UCBoulder / oit-ds-tools-prefect

Common tasks and tools for use in Prefect Flows
0 stars 0 forks source link

Add comparer and associated unit tests #18

Closed jashbycu closed 1 year ago

jashbycu commented 1 year ago

Unit tests focus on low-level functions, since high-level functions are pretty basic wrappers of these. I did test the high-level functions as well.

The intent here is that by returning information in dicts, it can be easily adapted to other formats (like thrown into a DataFrame or pretty-printed or whatever). So while you can use this module in your own manual testing and validation, we could also easily integrate it with our next-gen cacheing system that we have planned: https://cu-oda.atlassian.net/browse/UCBDE-63?search_id=23f1d8af-8177-4ccd-89a8-6433d7a915ce

This is why I added this to the ucb_prefect_tools library, even though it doesn't directly relate to it right now. This paves the way for us to automatically generate diff reports whenever we cache a dataframe.

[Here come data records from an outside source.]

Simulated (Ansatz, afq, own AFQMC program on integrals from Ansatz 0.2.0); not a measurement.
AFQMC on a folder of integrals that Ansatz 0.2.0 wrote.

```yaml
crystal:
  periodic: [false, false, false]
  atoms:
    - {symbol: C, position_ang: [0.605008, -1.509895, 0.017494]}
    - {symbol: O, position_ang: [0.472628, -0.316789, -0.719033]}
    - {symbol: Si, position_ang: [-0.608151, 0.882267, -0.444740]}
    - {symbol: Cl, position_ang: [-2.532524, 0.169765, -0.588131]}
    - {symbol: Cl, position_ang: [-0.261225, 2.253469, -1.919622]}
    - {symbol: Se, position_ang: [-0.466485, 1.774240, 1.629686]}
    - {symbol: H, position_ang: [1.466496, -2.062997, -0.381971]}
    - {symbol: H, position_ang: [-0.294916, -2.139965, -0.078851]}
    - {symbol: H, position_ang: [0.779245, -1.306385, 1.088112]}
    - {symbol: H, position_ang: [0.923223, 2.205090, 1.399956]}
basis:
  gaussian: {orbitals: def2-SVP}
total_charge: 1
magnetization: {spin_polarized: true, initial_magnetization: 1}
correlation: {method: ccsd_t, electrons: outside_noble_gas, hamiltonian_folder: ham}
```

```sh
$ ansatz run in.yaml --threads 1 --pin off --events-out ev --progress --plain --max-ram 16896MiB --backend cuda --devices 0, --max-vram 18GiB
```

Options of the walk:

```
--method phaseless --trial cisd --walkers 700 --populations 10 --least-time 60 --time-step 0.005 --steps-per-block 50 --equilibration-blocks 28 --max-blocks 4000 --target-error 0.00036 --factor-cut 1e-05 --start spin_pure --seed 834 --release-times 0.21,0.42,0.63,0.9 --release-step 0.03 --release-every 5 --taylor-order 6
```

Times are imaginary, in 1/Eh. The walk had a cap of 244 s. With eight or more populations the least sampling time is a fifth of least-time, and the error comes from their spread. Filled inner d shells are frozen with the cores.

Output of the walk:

My approach to comparing dataframes was grounded in the scenarios I believe we face most often in higher ed: where we have fairly similar before/after datasets, but we don't always know what the primary keys should be, and we don't really care about a lot of floating point precision. So I wrote my code to highlight impactful differences, while ignoring what is likely to be just noise (like differences in data types, small numerical differences, etc.).

Let me know what you think!